Behold, the power of SQUID.


The Hurrrricaaaaa-aaane ...

2004-08-12 - 7:02 p.m.

So, I'm buggering off to Portland, but that's really not so interesting. Expatriates and madmen like myself are always fleeing from the lands we've tilled with our lunacy to seed fertile new grounds. I figure on taking in the scene, maybe finding work in an umbrella shop, snapping photos of the street corner where Chuck Palhaniuk was beaten up, and taking part in the Emily Dickinson Sing-a-Long.

Also, today was the end of my year-long acolytage with Mssrs. Barnes and Noble, but that's not really so interesting. I just use up my vacation and personal days and frantically buy things with my employee discount while it's still good for a week or two, and then spend several months trying not to answer the phone with: "Thank you for calling Barnes and Noble, how can I help you?" and wishing I didn't know how long The Da Vinci Code has been on the B&N top 10 list (11 months).

What's really interesting is my new friend, Charlie.

Yes, yes, accuse me of namedropping if you must, but I feel no shame. We've a real kinship, Charlie and I, and I have a feeling that we're going to be real, REAL close.

In case you've been chainsawing hookers for the past 26 hours or so, let me catch you up to date. Charlie started off as the charming tagalong of a buxom tropical storm starlet named Bonnie (and, sadly, they've already had a Hurricane Clyde, so that was out of the question. There is no joy in meteorology). Bonnie followed the usual glamorous path of storms that hit the Gulf, doing a brief whirlwind tour of the Bahamas before hitting the sultry Gulf and tossing all her rain and winds in a glorious rush at the Panhandle, leaving herself heaving and spent at the mouth of the Mississippi, to be strewn across the Eastern seaboard as a patchy tropical depression.

Charlie, though, had bigger ideas. Rather than rip-roaring straight into the sea, he took a brief hop through Jamaica and then started building some fury in the Strait. By the time the 11th of August had drawn its curtain, Charlie had roared his way into full-fledged hurrican status, with all the requisite glory and Weather Channel coverage.

He has since provided nonstop entertainment. The current estimation has ol' Chuck building himself up to a full Category 3, with storm surges cresting 12 feet and winds peaking at 120 miles-per-hot-damn-hour, and then crashing into the Tampa Bay crescent like George Bush driving a Caddy into a Houston bar.

The Weather Channel, altruistic bastards that they are, have been kind enough to create chintzy graphics demonstrating what can happen to a low-lying Florida town when storm surges come barrelling in, chewing up cheap beach homes and spitting out wet plaster and empty sunscreen bottles, toppling pink stucco hotels into the gnashing surf with the dull roar of a thousand affordable sexual encounters gone to foam.
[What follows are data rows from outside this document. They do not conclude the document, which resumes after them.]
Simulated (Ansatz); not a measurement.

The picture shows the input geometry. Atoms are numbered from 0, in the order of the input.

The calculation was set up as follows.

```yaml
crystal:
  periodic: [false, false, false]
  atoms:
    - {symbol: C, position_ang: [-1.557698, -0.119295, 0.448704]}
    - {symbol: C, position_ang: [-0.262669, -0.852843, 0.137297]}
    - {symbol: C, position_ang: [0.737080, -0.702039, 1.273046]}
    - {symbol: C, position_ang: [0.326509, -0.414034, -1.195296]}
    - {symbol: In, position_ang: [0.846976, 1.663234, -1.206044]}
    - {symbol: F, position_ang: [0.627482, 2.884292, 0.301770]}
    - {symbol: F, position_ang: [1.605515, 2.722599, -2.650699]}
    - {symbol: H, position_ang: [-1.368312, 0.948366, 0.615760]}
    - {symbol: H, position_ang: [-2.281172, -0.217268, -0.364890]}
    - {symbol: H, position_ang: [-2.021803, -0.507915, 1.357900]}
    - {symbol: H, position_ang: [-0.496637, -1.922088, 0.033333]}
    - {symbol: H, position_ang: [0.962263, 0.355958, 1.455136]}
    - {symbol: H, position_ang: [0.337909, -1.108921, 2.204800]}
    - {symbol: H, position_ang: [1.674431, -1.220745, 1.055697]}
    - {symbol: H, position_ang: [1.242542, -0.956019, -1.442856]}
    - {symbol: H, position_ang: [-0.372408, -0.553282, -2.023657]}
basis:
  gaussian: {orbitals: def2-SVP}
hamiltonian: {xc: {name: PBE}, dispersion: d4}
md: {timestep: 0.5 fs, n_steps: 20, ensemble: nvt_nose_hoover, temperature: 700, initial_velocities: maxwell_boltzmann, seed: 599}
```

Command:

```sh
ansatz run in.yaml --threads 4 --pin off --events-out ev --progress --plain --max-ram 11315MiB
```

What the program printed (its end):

Lest you didn't know, I'm currently making my residence in a palatial home that could've charitably been called a "beach cottage" back when it was on the beach. Now there's a road and a small development of McMansions between it and the water, and it's just a cheap house on blocks with walls that I put my hand through and lots and LOTS of windows.

In short, Duke, we're looking at a shitstorm.

The Sudakoff Center is stuffed full of newly-arrived freshmen and their parents who arrived today for pre-Orientation and early arrival students and summer students. The nearest secondary shelter is fookin' Tuttle Elementary, which is a mere jaunt if you've got a damned car.

Heph is taking wing for Atlanta, Da5id is in parts unknown, Pairodox and all his Folk have fled south like hobbits, and we are, like The Word without Spider Jerusalem, fucked and abandoned.

But that's okay. Because we're cunning.

I think we'll just kill Stephen King and take HIS house. Bastard won't see THAT coming.

So, uh, check in by Sunday or Monday, and if the power is back on and I'm still alive and my house is standing, I'll give you the gory details and toss out another entry to the increasingly Curare-centric story.

Hmm. Funny old thing, life.

Alf widdershins, Children of the Revolution.